In parenting, we think we are the ones who give, provide or do whatever we can for our children, don’t we? At the same time, we could receive tremendous gifts from them. It is just a matter of if you are willing to see and receive them as gifts.
Let’s say…some people may be currently in a highly stressful job.
Or some of us may have been laid off and are encountering financial turmoil.
Or you may be in the middle of a dispute with your partner or the process of divorce. Even though you know that fighting or arguing in front of the children is of no benefit to them, you end up doing just that.
Or you do not have family in the same town and you have a partner, but he/she cannot look after him/herself, so you have to practically do everything yourself.
Or you or your partner may have certain health issues. Then you don’t have the time and energy to even look after and care for yourself.
Even in these challenging circumstances, you may not be able to do much for your child, even though you want to, so you may feel you are inadequate.
You blame yourself for not being able to give them what you want for them. You may even feel that your child is blaming you for your inadequacies. Often, the sense of inadequacy comes from you. It appears your child is blaming you. In fact, that is only what you imagine they think of you. An interesting fact is that your child will mimic your self-blame behaviour. When we feel guilty, our children feel they “did something wrong”. Please acknowledge yourself, because you are doing what you can do. So STOP blaming yourself. It does not work if both of you are doing this!
Instead, try to play with your child for at least 10 or 15 minutes for a several times in a day if you can. I am not saying this for your child. Here I am saying this for YOU.
Playing with children will take you out of all the seriousness that you are facing.
While you are with your child, be curious, vulnerable, non-judgmental, in the moment and playful like a child. There is no “should” or “shouldn’t” in this world. Just be! Just enjoy the moment with them.

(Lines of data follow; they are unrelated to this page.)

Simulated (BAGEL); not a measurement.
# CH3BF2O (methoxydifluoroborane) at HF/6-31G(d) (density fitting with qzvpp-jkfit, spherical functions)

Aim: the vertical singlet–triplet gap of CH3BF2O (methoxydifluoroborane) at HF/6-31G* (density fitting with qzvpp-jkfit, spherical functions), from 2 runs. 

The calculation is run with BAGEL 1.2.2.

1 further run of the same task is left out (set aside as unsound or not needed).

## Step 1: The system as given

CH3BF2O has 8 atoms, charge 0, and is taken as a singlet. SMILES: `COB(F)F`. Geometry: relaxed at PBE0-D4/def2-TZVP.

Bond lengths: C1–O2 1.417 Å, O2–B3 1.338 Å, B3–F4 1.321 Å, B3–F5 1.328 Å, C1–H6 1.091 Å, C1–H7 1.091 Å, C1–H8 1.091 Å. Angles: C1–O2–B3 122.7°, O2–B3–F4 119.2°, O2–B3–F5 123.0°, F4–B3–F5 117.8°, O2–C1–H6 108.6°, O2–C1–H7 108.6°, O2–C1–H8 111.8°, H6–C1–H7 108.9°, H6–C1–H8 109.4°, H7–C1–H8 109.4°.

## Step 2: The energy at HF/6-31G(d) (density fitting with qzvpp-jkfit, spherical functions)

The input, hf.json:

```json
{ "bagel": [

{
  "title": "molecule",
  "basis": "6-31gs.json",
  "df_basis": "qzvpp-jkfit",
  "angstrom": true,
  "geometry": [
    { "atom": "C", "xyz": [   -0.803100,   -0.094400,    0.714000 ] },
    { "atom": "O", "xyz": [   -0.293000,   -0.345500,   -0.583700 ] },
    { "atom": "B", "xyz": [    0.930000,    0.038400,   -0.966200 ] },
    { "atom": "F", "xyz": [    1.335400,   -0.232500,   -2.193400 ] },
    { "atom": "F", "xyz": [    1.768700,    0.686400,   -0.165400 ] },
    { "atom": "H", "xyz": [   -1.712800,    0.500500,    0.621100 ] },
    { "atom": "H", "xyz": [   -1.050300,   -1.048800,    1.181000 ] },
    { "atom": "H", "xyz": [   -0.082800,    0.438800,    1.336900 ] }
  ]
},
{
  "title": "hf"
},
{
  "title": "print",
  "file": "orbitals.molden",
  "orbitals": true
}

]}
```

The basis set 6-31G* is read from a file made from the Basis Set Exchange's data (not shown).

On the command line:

This is gifting an opportunity for you to remember who you truly are.
When you take yourself out of the duality of “should” and “shouldn’t”, then you may be able to perceive what you are facing in a different way.
If you are curious, you may ask yourself, “how can I change it?” or “what else is possible here?”
If you are vulnerable, you may ask for help from others or share your experience with others and may then have a more intimate relationship with yourself and others. If you are non-judgmental, you will not blame yourself and feel guilty about yourself and others being inadequate. You may even not consider yourself as being inadequate.
If you are in the moment, you may be aware of everything around you without your own filter.
If you are playful, it becomes easier for you to try a new thing and not be concerned about consequences.
These are amazing gifts that we can receive from children. Have we underestimated our children’s potential capabilities? Have we been so drowned in our own issues, that we did not see these aspects of children?
What is more, children are so happy if we have fun with them. This works for both parties.
What if there are opportunities in parenting for you to remember who we truly are (where we did not make any judgement and were living in the moment).
Receiving gifts from your child means we are giving our gift to them. This interaction occurs at the same time.